Cost of Equity Calculator
Created by: James Porter
Last updated:
Estimate a CAPM-style required return for equity investors from risk-free rate, beta, and expected market return assumptions.
Cost of Equity Calculator
FinanceEstimate a CAPM-style cost of equity from risk-free rate, beta, and expected market return assumptions.
What is a Cost of Equity Calculator?
A cost of equity calculator estimates the return investors may require for owning equity in a business.
In simple valuation work, it often acts as the discount rate or hurdle rate used to judge whether expected returns are adequate.
This matters because equity is risky capital.
Investors generally expect more than the risk-free rate when they accept company-specific and market-related uncertainty.
A CAPM-style calculator is not perfect, but it provides a disciplined starting point for turning risk assumptions into a usable return estimate.
How the CAPM-Style Cost-of-Equity Estimate Works
The calculator first estimates the equity risk premium by subtracting the risk-free rate from the expected market return.
It then multiplies that premium by beta and adds the result back to the risk-free rate.
This gives a required-return estimate that increases when market risk premiums are wider or when the stock’s beta is higher.
Core CAPM-style relationships
Equity risk premium = expected market return - risk-free rate
Risk-premium contribution = beta × equity risk premium
Cost of equity = risk-free rate + beta × equity risk premium
Example Scenarios
Example 1: Higher-beta stock
A stock with a higher beta will usually produce a higher cost-of-equity estimate under the same market assumptions.
Example 2: Wider market premium
If expected market return rises relative to the risk-free rate, the implied return hurdle for equity also rises.
Example 3: Valuation starting point
Analysts often use cost of equity as one input when deciding what discount rate a stock’s future cash flows should face.
How People Use This Calculator
- Estimate a simple required return for equity risk.
- Translate beta and market assumptions into a usable hurdle rate.
- Frame valuation and discount-rate discussions more consistently.
- Compare how different beta assumptions change return expectations.
Tips for Better Cost-of-Equity Use
Do not mistake precision for certainty.
Small changes in beta or expected market return can move the result materially, so the output should be treated as a range-supported estimate rather than a single unquestionable number.

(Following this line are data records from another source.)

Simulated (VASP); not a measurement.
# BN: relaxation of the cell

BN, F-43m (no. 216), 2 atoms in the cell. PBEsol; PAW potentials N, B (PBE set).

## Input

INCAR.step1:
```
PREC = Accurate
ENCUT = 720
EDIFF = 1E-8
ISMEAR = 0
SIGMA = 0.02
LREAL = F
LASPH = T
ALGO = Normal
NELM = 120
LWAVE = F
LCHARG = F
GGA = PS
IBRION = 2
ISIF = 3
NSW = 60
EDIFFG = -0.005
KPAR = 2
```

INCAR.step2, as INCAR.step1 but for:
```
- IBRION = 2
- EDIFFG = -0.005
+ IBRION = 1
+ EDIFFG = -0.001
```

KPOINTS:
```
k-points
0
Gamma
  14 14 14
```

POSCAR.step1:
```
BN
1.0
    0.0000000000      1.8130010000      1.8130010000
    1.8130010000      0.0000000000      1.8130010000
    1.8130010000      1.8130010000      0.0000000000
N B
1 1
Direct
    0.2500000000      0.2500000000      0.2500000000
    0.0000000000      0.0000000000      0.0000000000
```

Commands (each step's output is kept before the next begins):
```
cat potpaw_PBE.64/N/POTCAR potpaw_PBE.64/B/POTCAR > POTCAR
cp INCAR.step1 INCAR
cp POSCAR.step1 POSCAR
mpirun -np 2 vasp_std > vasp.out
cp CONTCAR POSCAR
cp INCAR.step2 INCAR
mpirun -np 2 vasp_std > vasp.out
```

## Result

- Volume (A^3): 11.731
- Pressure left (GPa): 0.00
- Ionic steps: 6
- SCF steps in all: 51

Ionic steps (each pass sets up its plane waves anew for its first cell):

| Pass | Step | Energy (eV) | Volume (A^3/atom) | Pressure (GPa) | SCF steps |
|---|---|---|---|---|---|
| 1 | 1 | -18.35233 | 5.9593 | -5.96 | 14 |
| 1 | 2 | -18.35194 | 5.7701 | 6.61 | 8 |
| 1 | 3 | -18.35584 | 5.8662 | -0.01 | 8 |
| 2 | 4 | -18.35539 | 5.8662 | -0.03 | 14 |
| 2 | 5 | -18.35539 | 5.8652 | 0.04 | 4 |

If the analysis is for a specific project or company structure, CAPM may need support from additional methods rather than standing alone.
Frequently Asked Questions
What is cost of equity?
Cost of equity is the return investors require for taking equity risk in a business. It is often used as a valuation input or hurdle rate in investment analysis.
How does CAPM estimate cost of equity?
CAPM adds the risk-free rate to beta multiplied by the equity risk premium. This links required return to both market risk and company sensitivity to that risk.
What does beta measure?
Beta estimates how sensitive a stock is to broader market movements. A beta above 1.0 implies higher market sensitivity, while a beta below 1.0 implies lower sensitivity.
Is CAPM perfect?
No. It is a simplified framework, not a complete truth about valuation. The output depends heavily on the assumptions used for beta, the risk-free rate, and expected market return.
Sources and References
- General corporate-finance references explaining CAPM and cost of equity.
- Equity-valuation resources covering beta, risk-free rate, and equity risk premium assumptions.
Planning Note
Cost of Equity Calculator is a planning estimate. Equity analysis depends heavily on assumption quality, capital structure, and how much uncertainty sits behind the valuation inputs.